Five-year-old Sawyer Huang, right, feeds the pigeons at Stuyvesant Town in New York City

When new owners took over an apartment building in the New York City borough of Queens, they promptly set about filing eviction notices, suing nearly half of the building's tenants — some of them multiple times — within the first 16 months. That amounted to 965 court proceedings against 2,124 apartments, compared with just 50 court proceedings in the final year of the previous owner. The complaints alleged that the tenants were subletting illegally or had not paid their rent or security deposits, even though the tenants often had records proving otherwise. To the tenants, it seemed as though every possible legal vulnerability was being sought out in an effort to force them out.

This kind of activity — flushing out low-rent tenants and replacing them with wealthier new renters — has been a staple of strong real estate markets for years. What was different over the past few years was how widespread this Dickensian business model had become, largely fueled by Wall Street money seeking high rates of return. Another difference was how much the general investing public — through university endowments and pension funds — became party to such morally dubious schemes. Consider it another footnote to the Gilded Age we just passed through.

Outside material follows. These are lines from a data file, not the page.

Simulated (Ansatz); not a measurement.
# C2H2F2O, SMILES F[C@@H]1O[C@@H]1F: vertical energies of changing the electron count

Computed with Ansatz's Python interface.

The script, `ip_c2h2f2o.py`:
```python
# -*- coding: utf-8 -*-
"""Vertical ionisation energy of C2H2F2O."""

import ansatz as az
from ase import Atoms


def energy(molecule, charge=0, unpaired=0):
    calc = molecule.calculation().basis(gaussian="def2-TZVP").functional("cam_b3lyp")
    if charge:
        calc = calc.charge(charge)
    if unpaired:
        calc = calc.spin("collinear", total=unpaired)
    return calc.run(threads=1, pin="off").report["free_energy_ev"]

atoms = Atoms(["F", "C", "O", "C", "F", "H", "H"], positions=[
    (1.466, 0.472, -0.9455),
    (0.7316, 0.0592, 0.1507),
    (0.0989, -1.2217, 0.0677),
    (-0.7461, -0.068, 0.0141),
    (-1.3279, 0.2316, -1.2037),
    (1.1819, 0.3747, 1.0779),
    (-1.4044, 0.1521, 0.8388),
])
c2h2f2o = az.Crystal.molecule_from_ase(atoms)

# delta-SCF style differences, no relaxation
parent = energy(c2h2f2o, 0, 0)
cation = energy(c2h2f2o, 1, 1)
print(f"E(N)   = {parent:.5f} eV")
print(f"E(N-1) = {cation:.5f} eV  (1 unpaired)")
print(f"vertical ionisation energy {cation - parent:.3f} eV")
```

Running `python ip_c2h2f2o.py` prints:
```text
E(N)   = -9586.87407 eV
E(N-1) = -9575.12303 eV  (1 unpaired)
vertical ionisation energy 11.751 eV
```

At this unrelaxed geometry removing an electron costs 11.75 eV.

This investment trend, which flourished from 2005 until the financial crisis hit in 2008, threatened a cherished pillar of urban policy — affordable housing, which has long been regarded as essential for maintaining vibrant diversity in our cities. The victims are among the huge numbers of Americans (estimated at close to 100 million before the latest housing boom promoting homeownership) who rent their primary residences — poor, working-class and even middle-class folks — who have been overshadowed in the deluge of media coverage of the debacle in single-family housing. (Affordable housing refers to that costing no more than a third of a family's income.)

But as private equity funds seized on the rental market in major cities in recent years, all this was jeopardized by the need to generate fat returns of 15%-20% per annum. Worse, this business model was based on a dirty secret — expelling as many existing tenants as possible. This is the thuggish reality behind otherwise respectable-sounding prospectuses offered to investors to explain how they could service high debt on mortgage-backed securities. "The borrower anticipates to recapture approximately 20%-30% of the units [roughly within the first year] and 10% a year thereafter," explained a prospectus for a portfolio of buildings in upper Manhattan being bought by Apollo Real Estate Advisers (now AREA Property Partners), with a primary mortgage from a Credit Suisse subsidiary. The normal turnover rate in cheap or moderate rent-regulated apartments in New York City is 5.6%, according to data from the New York City Rent Guidelines Board.

"From a public policy standpoint, you can make a strong case that it is not desirable [for Wall Street money to be in this market], and equally strong you can say that housing regulators or authorities in New York and most other cities have been asleep at the wheel for the last five and 10 years — this stuff is going on everywhere," says Guy Cecala, CEO of Inside Mortgage Finance Publications, a stable of industry newsletters, who worries that the very idea of affordable housing is under threat.

But these securitized transactions were considered a legitimate business strategy by investors, who typically focus on the cash flow from these deals, not the fine points on how cash is generated. "These could have all been brothels or sweatshops underlying them, and nobody would know that either," says Cecala, who notes that "one of the reasons for buying securities ... is supposedly you don't have to worry about any of that; someone else is supposed to have signed off on the legality of the transactions, the business practices, everything."